Stevens v. . Brennan

79 N.Y. 254 | NY | 1879

[EDITORS' NOTE: THIS PAGE CONTAINS HEADNOTES. HEADNOTES ARE NOT AN OFFICIAL PRODUCT OF THE COURT, THEREFORE THEY ARE NOT DISPLAYED.] *256 [EDITORS' NOTE: THIS PAGE CONTAINS HEADNOTES. HEADNOTES ARE NOT AN OFFICIAL PRODUCT OF THE COURT, THEREFORE THEY ARE NOT DISPLAYED.] *258 Herter Bros., by reason of the fraud of E.A. Stevens, could reclaim the furniture and retake it from his possession, or from the possession of any one except a transferee in good faith and for a valuable consideration. A transfer of goods by a fraudulent purchaser as security for or in payment of a precedent debt does not make the transferee a bona fide purchaser within the rule so as to enable him to hold the goods against the original vendor. There must be a fresh consideration at the time of the transfer to confer a good title as against the true owner. (Root v. French, 13 Wend., 570; Weaver v. Barden,49 N Y, 286.) And in a suit by the true owner to recover the goods against a person who claims title under the fraudulent vendee, the burden is upon the party claiming such title of proving that he is a purchaser in good faith and for value.
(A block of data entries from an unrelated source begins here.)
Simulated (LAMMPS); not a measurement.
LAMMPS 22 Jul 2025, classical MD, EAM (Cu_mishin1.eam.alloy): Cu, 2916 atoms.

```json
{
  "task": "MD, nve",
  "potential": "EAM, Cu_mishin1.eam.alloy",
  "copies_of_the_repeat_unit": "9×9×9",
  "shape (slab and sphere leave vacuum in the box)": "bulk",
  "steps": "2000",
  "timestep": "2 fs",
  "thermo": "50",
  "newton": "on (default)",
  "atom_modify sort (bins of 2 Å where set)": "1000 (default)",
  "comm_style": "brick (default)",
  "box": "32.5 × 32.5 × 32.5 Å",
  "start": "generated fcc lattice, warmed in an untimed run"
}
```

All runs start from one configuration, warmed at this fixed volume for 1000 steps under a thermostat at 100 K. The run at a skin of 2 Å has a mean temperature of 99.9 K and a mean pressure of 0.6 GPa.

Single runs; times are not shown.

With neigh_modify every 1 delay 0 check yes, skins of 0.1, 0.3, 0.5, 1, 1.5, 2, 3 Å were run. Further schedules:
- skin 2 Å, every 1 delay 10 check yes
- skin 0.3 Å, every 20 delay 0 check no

The defendant's intestate took the goods in question upon the requisition of Herter Bros. made in the replevin proceedings against E.A. Stevens the fraudulent purchaser, from the house which he occupied, but from which he was temporarily absent at the time the sheriff took the property. The defendant's intestate was not a trespasser in entering the house to execute the writ. He was admitted by some person therein and he had, by virtue of the direction of Herter Bros. indorsed on the affidavit in the action, the same right as they would have had to take the furniture in question. Upon the trial the plaintiff produced as the source of his title to the property, a bill of sale, executed by E.A. Stevens and his wife, which recited a consideration, but gave no proof of consideration independent of the recital in the instrument. The defendant on his part established by the admission of the *259 plaintiff on the trial and by other evidence, the fraud of E.A. Stevens in obtaining the goods, and it was shown by the testimony of the wife of E.A. Stevens that no consideration was paid by the plaintiff at the time the bill of sale was executed, and the only inference, if any, which can be drawn from the evidence in favor of the existence of a consideration is that the bill of sale was taken in payment for, or as security for a debt owing by E.A. Stevens to the plaintiff. The defendant's counsel at the conclusion of the evidence moved to dismiss the complaint, whereupon the plaintiff's counsel asked to go to the jury on the question of plaintiff's possession of the property when it was taken by the defendant's intestate. The court refused to submit that question to the jury and dismissed the complaint.

There was no error in this disposition of the case. The question in whose possession the goods were at the time they were taken by the sheriff, was, as the case stood, unimportant. If they were in the possession of the plaintiff, Herter Bros., or the sheriff acting for them, had a right to take them unless the former was a bona fide purchaser for value. And if the recital of a consideration in the bill of sale was any evidence thereof as between the plaintiff and the sheriff or Herter Bros., the evidence of Mrs. Stevens, which was not denied or contradicted, destroyed any presumption arising from the recital, and a verdict of the jury finding that there was any new contemporaneous consideration, would not have been justified. As the case stood, therefore, when the motion to dismiss was granted, it appeared that Herter Bros. had a good title to the furniture with the right of possession, and the taking by the sheriff, by their direction, was justified.

The plaintiffs' counsel, on the trial, interposed a general objection to a question put to Mrs. Stevens whether any money was paid by the plaintiffs when the bill of sale was given. The objection was overruled and exception taken. No ground of objection was specified, and it is now claimed that she was incompetent to testify on the point to which the question related under section 399 of the Code. The *260 general objection could only be considered as applying to the competency or materiality of the evidence and not to the competency of the witness to testify upon the subject. Nonconstat if the objection had been put on that ground, the fact would have been proved by other witnesses.

The judgment should be affirmed.

All concur.

Judgment affirmed.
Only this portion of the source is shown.